Sentence of July 21, 1994 (Galway) (marital relationship)

            In the present case, the Judges in first instance, holding the Petitioner incapable of assuming the essential obligations of marriage, took as their measure "the care and concern essential to build up a normal and human marriage relationship" (Acts, 99). But there seems to be no way by which one can establish a working juridic criterion to judge the "normality" of a marriage relationship. As a result of Original Sin, the relationship between husband and wife will always tend in some way to diverge from the harmony which the covenant of conjugal love morally calls for. In the first state of creation, perfect harmony between man and woman was no doubt achieved without effort. But, after the Fall, " The harmony in which they had found themselves, thanks to original justice, is now destroyed: the control of the soul's spiritual faculties over the body is shattered; the union of man and woman becomes subject to tensions, their relations henceforth marked by lust and domination" (CCC 400). Only those couples who are prepared to make a sustained effort and who at the same time count on the help of grace are likely to achieve a close and serene relationship. It follows that however regrettable and however morally imputable (to one or both parties) marital discord may be, some measure of it is common and simply a sign of human imperfection.

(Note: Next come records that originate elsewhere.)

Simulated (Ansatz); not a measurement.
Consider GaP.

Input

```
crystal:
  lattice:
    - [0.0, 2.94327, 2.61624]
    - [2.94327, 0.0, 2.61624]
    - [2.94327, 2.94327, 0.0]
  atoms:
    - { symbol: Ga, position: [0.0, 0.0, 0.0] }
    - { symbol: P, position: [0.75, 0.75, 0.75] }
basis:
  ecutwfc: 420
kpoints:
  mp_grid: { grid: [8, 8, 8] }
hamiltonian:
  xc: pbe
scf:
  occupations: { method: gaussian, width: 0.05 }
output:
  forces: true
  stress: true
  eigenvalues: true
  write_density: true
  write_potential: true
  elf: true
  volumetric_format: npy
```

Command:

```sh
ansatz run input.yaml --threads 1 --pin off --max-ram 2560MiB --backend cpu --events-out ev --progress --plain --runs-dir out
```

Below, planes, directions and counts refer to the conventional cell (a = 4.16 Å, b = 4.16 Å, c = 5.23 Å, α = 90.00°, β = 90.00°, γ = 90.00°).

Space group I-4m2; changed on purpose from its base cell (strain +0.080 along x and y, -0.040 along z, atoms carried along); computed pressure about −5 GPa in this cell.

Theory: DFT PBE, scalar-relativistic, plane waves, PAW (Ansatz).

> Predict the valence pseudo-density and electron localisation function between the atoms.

            Even in cases where the discord has become serious (as usually happens before conjugal life definitively breaks down), this of itself offers no proof of consensual incapacity. A marital breakdown can always be considered as a pathological event; yet it does not necessarily follow that there was anything pathological in the consent to marriage originally given. The pathology ending in the breakdown often derives not from some original constitutional incapacity but from the subsequent voluntary refusal of one or both spouses to make the effort needed to learn to get on. "Il fallimento dell'unione coniugale, peraltro, non è mai in sé una prova per dimostrare tale incapacità dei contraenti, i quali possono aver trascurato, o usato male, i mezzi sia naturali che soprannaturali a loro disposizione..." (AAS (1987) 1457)

            The first Sentence holds that the "ability to adjust to each other [is] an essential for marriage" (I, 100). While this is no doubt true from the viewpoint of ideal peace in actual conjugal life, it is a moral requisite of a successful marriage, not a juridic condition for the capacity to consent to the conjugal relationship, thus instituting the marital bond. Canon 1095, 2 and 3 specifically correlate consensual incapacity to the essential obligations of marriage in themselves, not to the person of the other spouse. This is quite clear and explains why rotal jurisprudence, despite one or two divergent voices, has constantly and solidly rejected the notion of "relative incapacity". *

            Adjustment to one another over a lifetime is always a difficult requirement of the married covenant. However one can see no way by which the law could judge with moral certainty that the deteriorated relationship of two spouses derived from an original and constitutional incapacity to get on - somehow attributable to the two of them - , and not from the simple moral failure, of one or the other or both, to measure up to the normal effort needed to adjust in married life.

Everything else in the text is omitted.